Wednesday, February 11, 2009

traveling mercies

This week was an adventure.

It started this last Thursday night…
Thursday night: Arlington and then home to Southlake
Friday night: Mason, TX (just northwest of Fredricksburg)
Saturday night: Brownwood, TX (central Texas)
Sunday night: Comanche, TX (little bit east of Brownwood)
Monday night: Missouri City, TX outside of Houston
Tuesday night (last night): Denton, TX north of Dallas/Ft.Worth
Friday night: Paris, France
Saturday night: Camp des Cimes, La Rivoire, Bourg d’Oisans, France

I’ve been reflecting on everything and I’m trying to crystallize all my favorite moments into memory…

Starting last Thursday… I played “volley-pong” around a ping-pong table with a crew of Indian students from University Texas Arlington. Goba and Anyesh (I know I have miserably miss-spelled their names) taught me how to play ping-pong using the rules of volley-ball… the result… little plastic ping-pongs flying through the air at break-neck speeds… running to hit the ball with your paddle to your team mate… running into the wall in your distraction… running while contortion-ing your arms like a Picasso painting to try and hit the ball back to the other side of the table.

Mason, TX is a beautiful small town in the middle of Texas mesquite flats and scattered scrub oaks. Surrounded for miles, by nothing but goat ranches, prickly pear, and pick-up trucks. I was there for a church retreat… we drove into the Texas sunset… up and down the hills… over cattle-guards… down a dirt path (for miles)… and finally descended down the steepest hill to discover a tiny little creek-bed valley that had whittled-out a beautiful hole between the hills. Lined with rock cliffs and floored with oak leaves. In this little hide-away were the largest oak trees… that grew horizontal to the ground, like crab-legs extending in long beautiful directions… littered with children climbing on their branches.

Conversations with people that I love to be around ensued. The hustle and bustle of a large group of people preparing a meal… and then all of us sitting down to eat it. Stories being told. Cooling temperatures in the night air… and as only country Texans know… that certain earthly smell… the aroma of the trees and soil that grows stronger as the earth cools.

Watching “Arrested Development” on the wall with a projector. Enjoying farm-made cheese and wine. Playing “salad-bowl” (a conglomeration of charades and word games) around a kitchen table while sipping peppermint tea.

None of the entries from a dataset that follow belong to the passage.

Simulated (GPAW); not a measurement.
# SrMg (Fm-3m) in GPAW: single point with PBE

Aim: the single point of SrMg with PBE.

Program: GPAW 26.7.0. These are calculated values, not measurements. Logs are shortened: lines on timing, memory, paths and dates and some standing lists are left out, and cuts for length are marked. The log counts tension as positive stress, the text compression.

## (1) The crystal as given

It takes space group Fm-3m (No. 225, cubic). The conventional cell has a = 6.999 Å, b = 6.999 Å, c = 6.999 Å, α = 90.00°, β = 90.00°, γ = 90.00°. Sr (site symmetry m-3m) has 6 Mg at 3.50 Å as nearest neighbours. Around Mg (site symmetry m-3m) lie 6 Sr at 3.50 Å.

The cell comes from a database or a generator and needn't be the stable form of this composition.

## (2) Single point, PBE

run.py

Jumping on the trampoline with my two little cousins Hannah and Jack. Hannah is twelve and Jack is eight. Hannah asking me questions… about God… about loving enemies… about her 6th grade crush Thomas who is moving to a different school.

Driving through the pine forests along I-45 as rain sprinkled the car… and finally, out-driving the storm and reaching the line in the sky between the dark rain clouds and the light-blue sky. The sun had just showed up when…. glug-bump glug-bump glug-bump… my back tire went flat. The wind was whipping! The storm front was right behind me… blowing my luggage over and making it difficult to keep my page in the car manual open to the right page! I was half way finished changing my tire. I loosened the lug-nuts by myself… which took all my muscles combined… got the spare out… had gotten the car on a jack… I had grabbed my camera to take pictures of the little dilapidated white shack and the green field at which I was parked.... when all of a sudden…! A giant 18-wheeler pulled over, and Doug the trucker/ odd knight in shining armor helped me finish changing my tire. Good Samaritan incarnated.


Falling asleep next to my grandmother, Peep, under her canopy bed. Intricate wood arched over my head with white lace hanging along its frames… an old treasure that Peep and Pop have had since they married over fifty years ago. It was storming! Rain pelted the side-walk outside. I didn’t want to get my pajamas from the car… so I borrowed pajamas from Peep… a giant moo-moo pajama dress…white flannel covered by little pink rose-buds. Peep and I told stories… rubbed noses in an Eskimo goodnight kiss… and fell asleep to her favorite radio station… soft-rock… I think I fell asleep to Cat Stevens “Bridge over troubled waters.”

…it was a lot of driving… but worth every second.